Edith Bieganek attended a nearby school through the eighth grade. With no high school nearby, she then stayed home and helped out her family. However, when she was 18, in 1929, she was able to enroll and board at St. Francis High School in Little Falls. Later that same year, she chose to stay with the nuns and become a nun herself.

Giving her thoughts about being a rider of an orphan train, Sister Bieganek said, “I was very devastated that I never knew my background. Then, in 1969, there was the first reunion of the Foundling Orphanage. I wrote ahead, asking for any information about myself. I was able to get my birth certificate, my Baptismal Certificate and my indenture papers. I can tell you, I felt that, at the time, my life was just beginning. Such a relief it was to see my father’s and mother’s names.”

Sister Bieganek also discovered that her father had been a seaman from New York, that her mother was born in Norway, that her parents had one other child, and that her father passed away shortly before she was born. “My mother had taken me to the orphanage when I was three weeks old,” added the nun. “She had written the reason as ‘her inability to care for the child.’ Perhaps, after my father died, she didn’t think she could care for two children, I don’t know—maybe she went back to Norway. No, I’ve never tried to find where my sibling might be.”

Other states also have orphan train reunions. However, according to Sister Bieganek, Minnesota and Nebraska have had the most. Wisconsin, she added, is currently planning on holding its first reunion.

And now, there is a national organization for the orphans and their families. Called the Orphan Train Heritage Society of America, Inc., it was started in 1986 by Mary Ellen Johnson of Springdale, AR.

“No, I’m not an orphan—or even a relative of an orphan,” she related as she addressed those attending the recent local meeting. “I’m just someone who is interested in this fascinating story.”
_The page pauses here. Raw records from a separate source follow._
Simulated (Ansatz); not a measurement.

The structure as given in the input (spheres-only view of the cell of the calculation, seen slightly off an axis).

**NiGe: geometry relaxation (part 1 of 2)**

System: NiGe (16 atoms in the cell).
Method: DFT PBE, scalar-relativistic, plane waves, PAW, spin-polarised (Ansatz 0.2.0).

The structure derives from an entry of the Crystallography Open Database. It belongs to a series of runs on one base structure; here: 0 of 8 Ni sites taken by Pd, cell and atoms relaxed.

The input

Since starting the society, Johnson has helped hundreds of the orphan train riders find their roots. She has also started a museum in Springdale of memorabilia from the orphans and articles from different states that tell about their arrivals. And, she has written a booklet called “The Never Ending Search,” which gives helpful information to those riders of the orphan trains, as well as their descendants, on how they might get data about their family history.

“Many of the orphans did very well,” concluded Wendinger. “Some became doctors and mayors. Two even became governors of their states—Alaska and North Dakota.”

Still, many of the orphans continue to be left with nagging thoughts—“Who am I? Where did I come from?”